The Grapevine

Luke Richardson is the sommelier at wine bar Le Di-Vin in Edinburgh. In his column for SLTN he shares his thoughts on all things wine-related and answers your questions about wine. If you have a question for Luke email it to

luke richardson
Picture: Isabel Kronenberger

Hi all, and welcome back to my monthly wine column.

This time we are going to look at the Chardonnay grape variety, which might very well take two or more columns to attempt to cover, mainly because Chardonnay can be made into nearly every white wine style there is – from the crisp, mineral and taut style of a good Chablis, through the medium-bodied and fruity unoaked styles that account for a good chunk of this grape variety’s production, to the rich, buttery and oaky style you would find in California and the myriad of styles available in the grape’s spiritual home, Burgundy!

It is the most versatile white grape out there, and very much a winemaker’s favourite – often seen as a good grape to use as a starter, to break into the world of wine.

Firstly, let’s look at what affects the flavours of Chardonnay – in a lot of ways, it is a very neutral grape that relies on the terroir and the finishing method for many of its flavours… but there are a few general attributes that can be noted.
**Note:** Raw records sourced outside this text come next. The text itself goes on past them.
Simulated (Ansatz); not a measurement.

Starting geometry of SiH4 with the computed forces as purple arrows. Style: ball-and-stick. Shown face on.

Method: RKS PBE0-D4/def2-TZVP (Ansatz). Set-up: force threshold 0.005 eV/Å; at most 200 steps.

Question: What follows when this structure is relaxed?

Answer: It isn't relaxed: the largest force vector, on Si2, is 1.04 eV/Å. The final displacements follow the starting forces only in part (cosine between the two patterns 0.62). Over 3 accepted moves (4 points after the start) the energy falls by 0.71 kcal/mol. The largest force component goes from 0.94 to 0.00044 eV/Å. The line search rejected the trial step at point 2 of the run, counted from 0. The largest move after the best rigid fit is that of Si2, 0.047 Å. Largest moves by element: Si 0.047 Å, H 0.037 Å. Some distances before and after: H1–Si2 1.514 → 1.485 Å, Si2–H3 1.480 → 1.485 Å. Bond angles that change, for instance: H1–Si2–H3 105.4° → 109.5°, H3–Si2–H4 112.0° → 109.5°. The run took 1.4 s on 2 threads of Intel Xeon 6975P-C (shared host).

For a start, the climate is hugely important – cool climate Chardonnay tends to be on the lighter end of the spectrum, with crisp acidity and often without oak influence. These unoaked styles tend to have similar flavours to greengage, apple or pear, with just a little texture in the mouth and a lemon-like acidity on the finish.

As the climates get hotter, the fruit tends to change to a riper style – think peach, melon or guava, and, although the acidity is still roughly citrus, it’s more like a baked lemon style – a little less bright, a touch more mellow.

In really hot climates, the fruit flavours taste more like fig, honey, mango or even banana – the super sweet fruits. This does not mean that the wines themselves have any more sweetness to them, but the flavours they remind us of get riper the hotter the climate is.

The next thing to take into account is the way that the wine has been aged – ie. if it was aged in oak barrels, what type of oak was used, and for how long was the wine in contact with said oak? The longer the oak is in contact with the wine, the more of an influence it will have.

The main flavour influencers from oak-ageing are either toasty, smoky flavours (from using new oak barrels) or nutty, buttery flavours (from using older oak barrels). For example, if you make a wine and age it for three or four months in new oak, there will be a hint of toasty and smoky flavours on the finish of the wine, but it will retain most of its acidity and freshness with just a hint of richness to the texture.

If you left the same wine for, say, a year in new oak barrels, the smoky and toasty flavours would be much stronger, and that longer period of time on the oak would also mute down the acidity to make the wine seem much fatter and richer.

Although generalisations can be problematic in the world of wine, the hotter climate wines tend to lend themselves more to heavy oak-ageing, as the generosity of those riper fruits soak up some of the more acrid flavours of the oak.